Matthew Lynn

Is France about to trigger the next financial crash?

Credit: Getty images

Its debts are out of control. There is very little space left to raise taxes any further. And the political establishment can’t agree on anything apart from postponing the whole issue for another year or two. It is a description that could apply to plenty of countries, and not least the UK. But right now, it is one that applies most acutely to France. With yet another government about to fall, and the CAC-40 stock market index falling sharply, the real question is this: will Paris be the centre of the next financial crash?

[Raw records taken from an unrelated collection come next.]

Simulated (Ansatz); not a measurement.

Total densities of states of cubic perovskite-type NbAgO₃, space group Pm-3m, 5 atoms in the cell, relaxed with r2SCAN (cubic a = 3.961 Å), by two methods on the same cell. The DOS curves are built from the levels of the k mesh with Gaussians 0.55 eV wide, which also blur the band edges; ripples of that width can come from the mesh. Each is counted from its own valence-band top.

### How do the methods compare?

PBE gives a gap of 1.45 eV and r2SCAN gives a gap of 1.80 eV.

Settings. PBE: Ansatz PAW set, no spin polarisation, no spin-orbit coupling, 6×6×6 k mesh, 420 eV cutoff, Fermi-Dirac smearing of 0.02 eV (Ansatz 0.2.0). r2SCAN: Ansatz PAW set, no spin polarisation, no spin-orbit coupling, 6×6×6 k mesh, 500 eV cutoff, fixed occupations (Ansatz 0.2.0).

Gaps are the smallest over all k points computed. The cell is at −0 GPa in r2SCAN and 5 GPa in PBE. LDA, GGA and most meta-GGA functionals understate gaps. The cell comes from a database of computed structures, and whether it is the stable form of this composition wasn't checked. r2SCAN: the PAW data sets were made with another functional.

The French prime minister François Bayrou yesterday took the plucky, if foolish, decision to recall parliament on 8 September for a vote of confidence. He is struggling to pass a Budget that would put in place some modest controls on public spending – not cuts, of course, but a slowdown in the rate of increase – as well as some symbolic gestures such as scrapping two public holidays. It seems highly likely that Bayrou will lose his vote of confidence. As such, the government will fall and President Emmanuel Macron will have to look for another PM – or else call fresh elections.

The hedge funds are clearly targeting France

It is hardly surprising that investors are growing increasingly nervous about France’s debt. The deficit is forecast to exceed 5 per cent of GDP this year and may well go over 6 per cent. Economic growth has ground to a halt. The tax rises imposed last year have done nothing to fix the hole in the nation’s finances, while the debt-to-GDP ratio has climbed over 110 per cent and state spending now accounts for 58 per cent of total output. Lots of European countries are addicted to state spending, but France is leading the way. It already has the third largest stock of outstanding debt in the world, after the far larger American and Japanese economies, and yet it keeps adding to it.

Investors are fretting over the prospect of yet another government falling. The benchmark CAC-40 fell heavily on Monday and was down by another 2.1. per cent this morning, far more than by any other major market. The yield on the country’s 10 year debt is now among the highest in the eurozone. It has already overtaken Greece and Portugal, nations at the heart of the last crisis, and it is very close to overtaking Italy.

Shares in major French banks such as Societe Generale and BNP Paribas, both of which are assumed by investors to be heavily exposed to French government debt, are down by 7 per cent and 5p per cent respectively today. The hedge funds are clearly targeting France, and shorting bank shares is the easiest way to play that trade.

The high-risk scenario is that the bond markets crash, one or more of the major banks run out of money, and the European Central Bank has to step in with a rescue. Once that happens, no one knows how it will play out. But one point is clear: it will be very messy. 

Of course, it may well blow over – as it has in the past. President Macron may be able to find a prime minister who can cobble together a Budget. Or fresh elections may elect a centrist administration that can start the hard grind of bringing spending under control. But right now, it does not look very likely. No one knows where the next financial crash will start. But Paris is looking increasingly like the trigger.